Magic exists in Middle Earth but casting spells is not what the LotRs is about.
Exactly, this is literally what I'm getting at. Casting spells is not what frieren is about either, the main conflict in frieren is not martial, its emotional.
Spell casting was always central to the plot and solving every problem with it builds up a narrative debt because we need to know what if anything will give Frieren a problem that she can't solve with magic missile.
Saying that you need to know how magic works because you need to know if anything will give frieren a problem is missing the point of the premise. For all intents and purposes frieren is saitama. The conflict is not whether or not she can oneshot the bad guy, its literally everything except that.
The problems in Frieren aren't martial problems that can be solved by force, they're indirect obstacles that you have to solve with actual understanding and are more about what you learn on the way.
Finding the flower field by following a squirrel, dealing with the senile old man, discovering the meaning of lotus ring meaning eternal love, replacing the lost son of a king and so on and so forth.
When you were watching one punch man, was the main thing on your mind "God, when are they gonna powerscale saitama? I need to know how his powers work so I know if he's in trouble." Obviously not, because that's not the conflict.
Its literally the same thing here, every single problem frieren faces is one that can't be solved with magic missle because none of her problems are martial.
It also is probably the cleanest way to introduce Serie to the series along with the many other character who (apparently, not currently reading the manga) come back later.
To go back to the LoTR example, imagine if Boromir had to enter a warrior exam for the party to be allowed to progress closer to mordor, and the exam is how legolas and aragorn were introduced. If you want to introduce important characters, there's a million ways to introduce characters organically instead of shotgunning them into a tournament partway into the story.

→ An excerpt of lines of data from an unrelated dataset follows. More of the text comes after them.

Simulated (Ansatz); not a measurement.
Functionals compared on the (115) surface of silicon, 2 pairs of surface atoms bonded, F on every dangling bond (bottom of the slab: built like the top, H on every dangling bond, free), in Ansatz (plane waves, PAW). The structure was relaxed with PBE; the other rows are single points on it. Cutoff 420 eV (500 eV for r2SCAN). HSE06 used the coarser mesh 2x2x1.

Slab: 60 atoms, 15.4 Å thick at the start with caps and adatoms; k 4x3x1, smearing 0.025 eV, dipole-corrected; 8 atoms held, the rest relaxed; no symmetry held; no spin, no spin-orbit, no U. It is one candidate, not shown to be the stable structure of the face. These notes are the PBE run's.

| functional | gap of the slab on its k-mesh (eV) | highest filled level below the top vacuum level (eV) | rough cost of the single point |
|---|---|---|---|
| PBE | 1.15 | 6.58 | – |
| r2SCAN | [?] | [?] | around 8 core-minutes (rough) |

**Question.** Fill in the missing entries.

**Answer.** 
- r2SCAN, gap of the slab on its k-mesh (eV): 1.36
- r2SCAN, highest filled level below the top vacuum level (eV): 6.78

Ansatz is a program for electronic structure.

I think a more reasonable reckoning for the tournament part of the arc is 4 episodes, I don't consider "everyone is on the same team doing a dungeon crawl" and Serie doing interviews to be a tournament.
Its 10 episodes of them stuck in the same plotline and same location when nearly every other episode was part of the road trip dealing with a different issue each time. I don't think its an unfair assessment to lump the whole thing in a single basket.